The band eventually secured a contract with Purnama Records and in 1972, their first album was released to much fanfare. The upbeat songs, such as “Di Pantai”, showcased what The Mercy’s were made of. It was, however, the band’s slower, more melancholic songs that fared better: “Tiada Lagi”, “Kisah Seorang Pramuria” and “Love.” The success of “Tiada Lagi”, their first single, was interrupted by a fellow Medan band, Judas, claiming that the song was theirs. To this day, however, the song still belongs to the Mercy’s back catalogue. “Kisah Seorang Pramuria” was considered to be their runaway success and perhaps their career-defining song. It was the song that people today identify most with The Mercy’s. It has all the trademarks of the band’s career: Charles’s nasal voice and Farfisa riffing, Albert’s meandering saxophone work and the sense of balladry supported by narrative lyrics told in first person which was to become The Mercy’s lasting style. The band also started their trend of inserting a song with English lyrics in their albums with the song “Love”, known for Charles’s and Albert’s emotional delivery on their instruments.

The second album followed a year later with pretty much the same formula and met with pretty much the same success. By the third album, the band had pretty much established a stable formula: lots of the trademark ballads with a few upbeat and jamming-oriented songs such as “Woman” and “Tak Mungkin” sometimes showcasing their rock n’ roll, blues and hustle roots. During this era, the band accumulated a lot of following and was even voted as the most popular band by several magazines and polls, including the poll conducted by the Armed Forces (!), considered the most prestigious popular music poll at the time.

At the height of the band’s popularity, Albert was fired in 1974 shortly after finishing the band’s eighth album, citing personal and musical differences. The band decided that they could go on without Albert and moved on as a quartet. After Albert’s departure, things got more laid back in the band’s quarter, thus allowing Charles to form a short-lived project called Ge & Ge (Genial and Gentlemen), whose musical output was not drastically different from The Mercy’s. The project, however, enjoyed moderate success with the single “Hanya Satu,” which sometimes finds itself amidst a compilation of The Mercy’s songs, despite being performed by an entirely different band. Rinto traced back his Malay and Batak roots and experimented with traditional music. This was evident later in the band’s three volumes of pop Melayu (Malay pop), released perhaps to cash in on the success of Koes Plus’s pop Melayu albums. Koes Plus were The Mercy’s label mates as The Mercy’s switched labels from Purnama to Remaco from their eighth album onwards. However, being more in touch with Malay and Batak musical tradition, The Mercy’s Malay pop outputs were drastically different from Koes Plus’s. While Koes Plus rejected to release a Mandarin-pop-influenced album, The Mercy’s agreed on releasing a Mandarin-pop-styled album, sometime at the end of their recording career. It was at this point also The Mercy’s re-recorded their early hits without Albert, with Charles’s organ and Erwin’s guitar solos replacing Albert’s parts. The session resulted in sleeker and more polished versions of their songs. The results of this session were later used for many of the band’s greatest hits compilation albums, thus diminishing Albert’s role in the eyes of many late listeners of the band except for a handful of songs.

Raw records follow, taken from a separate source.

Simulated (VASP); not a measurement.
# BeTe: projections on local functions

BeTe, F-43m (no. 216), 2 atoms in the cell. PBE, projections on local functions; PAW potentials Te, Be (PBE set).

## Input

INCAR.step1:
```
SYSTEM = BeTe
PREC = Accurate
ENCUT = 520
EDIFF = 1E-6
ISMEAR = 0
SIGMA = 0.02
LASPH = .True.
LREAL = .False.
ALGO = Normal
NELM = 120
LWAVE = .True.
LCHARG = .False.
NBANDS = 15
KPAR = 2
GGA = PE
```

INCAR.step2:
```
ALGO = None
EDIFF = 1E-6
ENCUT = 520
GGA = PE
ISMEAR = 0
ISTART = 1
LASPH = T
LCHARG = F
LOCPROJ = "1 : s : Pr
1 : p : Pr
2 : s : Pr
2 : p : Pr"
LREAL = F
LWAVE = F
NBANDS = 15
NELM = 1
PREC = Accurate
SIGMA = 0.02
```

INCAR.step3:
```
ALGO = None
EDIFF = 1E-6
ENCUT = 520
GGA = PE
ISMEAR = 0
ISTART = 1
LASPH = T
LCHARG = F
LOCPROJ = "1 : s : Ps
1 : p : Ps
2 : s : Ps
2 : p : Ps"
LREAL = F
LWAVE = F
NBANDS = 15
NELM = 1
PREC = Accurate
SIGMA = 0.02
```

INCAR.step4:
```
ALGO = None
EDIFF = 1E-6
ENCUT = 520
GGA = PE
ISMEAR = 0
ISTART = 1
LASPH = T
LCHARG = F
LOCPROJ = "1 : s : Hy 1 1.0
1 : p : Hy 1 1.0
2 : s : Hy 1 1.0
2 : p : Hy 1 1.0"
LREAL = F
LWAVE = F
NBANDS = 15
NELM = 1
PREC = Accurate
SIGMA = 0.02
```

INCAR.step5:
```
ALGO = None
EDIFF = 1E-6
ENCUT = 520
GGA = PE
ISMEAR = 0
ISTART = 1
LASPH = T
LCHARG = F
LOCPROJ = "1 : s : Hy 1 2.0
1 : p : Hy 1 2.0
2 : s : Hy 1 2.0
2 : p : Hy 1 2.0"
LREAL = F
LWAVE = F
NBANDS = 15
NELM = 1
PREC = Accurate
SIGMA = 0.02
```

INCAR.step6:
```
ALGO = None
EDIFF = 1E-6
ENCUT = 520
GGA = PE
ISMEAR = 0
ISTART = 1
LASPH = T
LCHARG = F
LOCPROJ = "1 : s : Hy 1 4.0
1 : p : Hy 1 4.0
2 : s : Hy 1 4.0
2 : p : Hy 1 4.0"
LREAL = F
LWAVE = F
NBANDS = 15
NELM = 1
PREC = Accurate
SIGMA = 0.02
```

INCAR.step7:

By 1978, it was clear that the band had become a shadow of their former selves. The balladry formula was no longer tried and true, but rather a tired one. Their ballads have become sappier yet less emotional. The return of Albert and the release of their final studio album, Mimpi, did not save them from calling it a day. By late 1978, the members parted ways and minded their own business. Charles chose to pursue his solo career and did not revive Ge & Ge. Rinto and Erwin became songwriters and producers for other musicians, establishing Lollypop Records, with Rinto becoming a more influential figure in pop music. Reynold ventured into the realm of fusion dangdut with his then wife, Camellia Malik, in an outfit called Tarantula. Albert continued on as a session saxophonist and ventured cafes in the Netherlands at times.

Twenty years after the breakup, the band chose to reunite and tour the nostalgia circuit. The reunion resulted in a live album and a karaoke album with old songs in new arrangements. They toured extensively with great success with Charles particularly in good spirits after recovering from stroke. One of their most memorable post-reunion performances was the televised sold out concert at Ancol, where they shared the stage with their contemporaries, D’lloyd and Koes Plus. The band’s newfound success was cut short, however, by Charles’s death in 2001. Realizing that they could never replace Charles, the remaining band members parted ways once again.

The legacy of the band lives on to this day, thanks to Remaco releasing a number of greatest hits albums and inserting the band’s songs into select compilation albums of Indonesian evergreen hits. In 2003, Remaco also remastered and re-released the band’s first six albums, whose rights were previously owned by Purnama Records, finally giving a chance to the younger generation to grasp The Mercy’s original, rawer sound. In January 2005, the band’s Rinto-penned ballad, “Ayah,” was reworked as “Aceh” and released as a single from the charity album for the 2004 tsunami/earthquake disaster in Aceh. The single was performed by a number of well-known Indonesian singers, including Ariel of Peterpan and Candil (then) of Seurieus.

Rinto hinted in an interview that The Mercy’s were never dissolved, but the band’s reunion is rendered improbable due to the apparent absence of Charles and that, at the time, there was nobody suitable enough to replace him. However, the final fate of the band was seemingly sealed by the death of Albert Sumlang in 2009. Concerts to honor The Mercy’s musical legacy have been held sporadically at times, with the latest held in November 2012, joined by Rinto who jammed with the sons of Albert Sumlang.

It is never an understatement to say that The Mercy’s have lasting impact on popular music in Indonesia. Along with Panbers and D’lloyd, they were the main proponents of Malay music influence in Indonesian popular music, which can be traced in a number of Indonesian bands today. The members of The Mercy’s are also astute in continuing their band’s legacy. The Mercy’s were influenced by Batak pop music and they also, in turn, influenced Batak pop music. This was continued by Charles Hutagalung through his activities in Batak pop music circles, making him a respectable figure in the development of Batak pop music. Rinto Harahap almost single-handedly revived Indonesian sentimental pop in early 80s and brought an unprecedented number of mostly female Indonesian sentimental singers to fame. This move has led him to both fame and notoriety. He, along with other producers following in his footsteps, was blamed for over-sentimentalizing pop music, resulting in sappy and counterproductive songs which were banned (!) by the Ministry of Information in the late 80s. However, to many musicians today, Rinto is respected as a great songwriter and producer and his great contribution to The Mercy’s and Indonesian pop music in general has been honored by two tribute albums by younger musicians.